There's no serde by design (aside from inspecting a tiny piece of metadata indic...

waynesonfire · on Feb 3, 2021

Of course there is. There is always deserialization. The data format is most definitely not native to the CPU.

wesm · on Feb 3, 2021

I challenge you to have a closer look at the project.

Deserialization by definition requires bytes or bits to be relocated from their position in the wire protocol to other data structures which are used for processing. Arrow does not require any bytes or bits to be relocated. So if a "C array of doubles" is not native to the CPU, then I don't know what is.

throwaway894345 · on Feb 3, 2021

Perhaps "zero-copy" is a more precise or well-defined term?

waynesonfire · on Feb 3, 2021

CPUs come in many flavors. One area where they differ is in the way that bytes of a word are represented in memory. Two common formats are Big Endian and Little Endian. This is an example where a "C array of doubles" would be incompatible and some form of deserilaziation would be needed.

My understanding is that an apache arrow library provides an API to manipulate the format in a platform agnostic way. But to claim that it eliminates deserialization is false.

dlnovell · on Feb 3, 2021

I wish I had your confidence, to argue with Wes McKinney about the details of how Arrow works

mumblemumble · on Feb 4, 2021

Iunno. That looks like "where angels fear to tread" territory to me.

rscho · on Feb 4, 2021

Hiya, a bit of OT (again, last one promise!): I saw your comment about type systems in data science the other day (https://news.ycombinator.com/item?id=25923839). From what I understood, it seems you want a contract system, wouldn't you think? The reason I'm asking is that I'm fishing for opinions on building data science infra in Racket (and saw your deleted comment in https://news.ycombinator.com/item?id=26008869 so thought you'd perhaps be interested), and Racket (and R) dataframes happen to support contracts on their columns.

ska · on Feb 3, 2021

You are right that if you want to do this in a heterogeneous computing environment, one of the layouts is going to be "wrong" and require an extra step regardless of how you do this.

But ... (a) this is way less common than it was decades ago (rare use cases we are talking about here ) and (b) it seems to be addressed in a sensible way (i.e. Arrow defaults to little-endian, but you could swap it on a big-endian network). I think it includes utility functions for conversion also.

So the usual case incurs no overhead, and the corner cases are covered. I'm not sure exactly what you are complaining about, unless it's the lack of liberally sprinkling ("no deserialization in most use cases") or whatever around the comments?

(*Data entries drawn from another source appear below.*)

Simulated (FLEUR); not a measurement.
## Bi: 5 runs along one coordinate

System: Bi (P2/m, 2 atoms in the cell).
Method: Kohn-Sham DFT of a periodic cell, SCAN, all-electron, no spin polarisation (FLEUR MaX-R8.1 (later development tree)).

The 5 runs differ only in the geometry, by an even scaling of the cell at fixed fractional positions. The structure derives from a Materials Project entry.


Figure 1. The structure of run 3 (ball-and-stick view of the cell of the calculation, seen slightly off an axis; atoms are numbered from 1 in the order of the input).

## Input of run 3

johncolanduoni · on Feb 3, 2021

Big endian is pretty rare among anything you’d be doing in-memory analytics on. Looks like you can choose the endianess of the format if you need to, but it’s little endian by default: https://arrow.apache.org/docs/format/Columnar.html. I’d suggest reading up on the format, it covers the properties it provides to be friendly to direct random access.